The judgment here does not specify any particular ground for the summary judgment. In that situation, we affirm the summary judgment if it can be upheld on any ground raised in the motion. We first look to see if the movant has proven her defensive claims as a matter of law. A forged deed is void ab initio. Hennessy v. Blair, 107 Tex. 39, 173 S.W. 871, 874 (1915); Dyson Descendant Corp. v. Sonat Exploration Co., 861 S.W.2d 942, 947 (Tex.App.-Houston [1st Dist.] 1993, no writ). Thus, a forged deed passes no title. Bellaire Kirkpatrick Joint Venture v. Loots, 826 S.W.2d 205, 207 (Tex.App.-Fort Worth 1992, writ denied). A forged deed lacks effectiveness, and neither consent, waiver, estoppel, implications, delivery, nor recording can give any legal effect to it. Commonwealth Land Title Ins. Co. v. Nelson, 889 S.W.2d 312, 318 (Tex.App.-Houston [14th Dist.] 1994, writ denied). We now decide if the summary judgment evidence conclusively shows that the signature of Hazel Beasley to the deed is not a forgery.
A critical factor in our analysis is the existence of deemed admissions. Burns served on Beasley requests for admissions that were never answered. If no timely response is served to requests for admissions, a request is considered admitted without the necessity of a court order. TEX.R. CIV. P. 198.2(c). When Beasley failed to respond to Burns' request for admissions, they were admitted. The effect is that the requests were conclusively established unless, on motion, the court permitted the withdrawal or amendment of the admissions. TEX.R. CIV. P. 198.3; Roark v. Stallworth Oil and Gas, Inc., 813 S.W.2d 492, 497 (Tex.1991).
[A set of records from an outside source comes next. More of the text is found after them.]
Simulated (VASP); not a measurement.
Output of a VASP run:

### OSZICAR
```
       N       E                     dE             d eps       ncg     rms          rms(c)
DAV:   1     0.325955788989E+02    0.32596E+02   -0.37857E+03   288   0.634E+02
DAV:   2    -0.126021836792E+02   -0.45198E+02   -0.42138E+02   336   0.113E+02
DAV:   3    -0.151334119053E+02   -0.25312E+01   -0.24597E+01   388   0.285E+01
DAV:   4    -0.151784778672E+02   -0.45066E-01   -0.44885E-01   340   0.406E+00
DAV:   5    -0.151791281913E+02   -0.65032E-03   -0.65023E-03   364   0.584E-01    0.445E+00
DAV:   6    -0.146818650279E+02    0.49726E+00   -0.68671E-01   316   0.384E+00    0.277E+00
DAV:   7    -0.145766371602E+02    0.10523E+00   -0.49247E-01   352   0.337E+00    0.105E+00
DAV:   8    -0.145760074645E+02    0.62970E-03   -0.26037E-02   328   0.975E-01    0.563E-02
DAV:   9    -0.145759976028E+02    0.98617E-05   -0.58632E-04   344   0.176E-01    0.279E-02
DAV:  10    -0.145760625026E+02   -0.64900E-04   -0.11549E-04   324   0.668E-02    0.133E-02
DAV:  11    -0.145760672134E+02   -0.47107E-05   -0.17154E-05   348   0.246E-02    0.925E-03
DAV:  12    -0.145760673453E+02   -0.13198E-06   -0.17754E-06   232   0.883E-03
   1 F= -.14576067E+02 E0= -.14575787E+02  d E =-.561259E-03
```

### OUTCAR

Burns explicitly relied on the deemed admissions to support her motion for summary judgment. Beasley did not ask the trial court to allow the withdrawal or amendment of the admissions. In such a situation, the deemed admissions constitute judicial admissions, and Beasley is not permitted to introduce testimony to controvert them. Marshall v. Vise, 767 *770 S.W.2d 699, 700 (Tex.1989); see Shaw v. National County Mut. Fire Ins. Co., 723 S.W.2d 236, 238 (Tex.App.-Houston [1st Dist.] 1986, no writ). The court in Marshall held that a party relying on an opponent's pleadings as judicial admissions of fact must protect the record by objecting to the introduction of controverting evidence and to the submission of any issue bearing on the facts admitted. That holding, however, was limited to situations involving trial, and has not been extended to require a party to object to controverting affidavits in the context of a motion for summary judgment.[4]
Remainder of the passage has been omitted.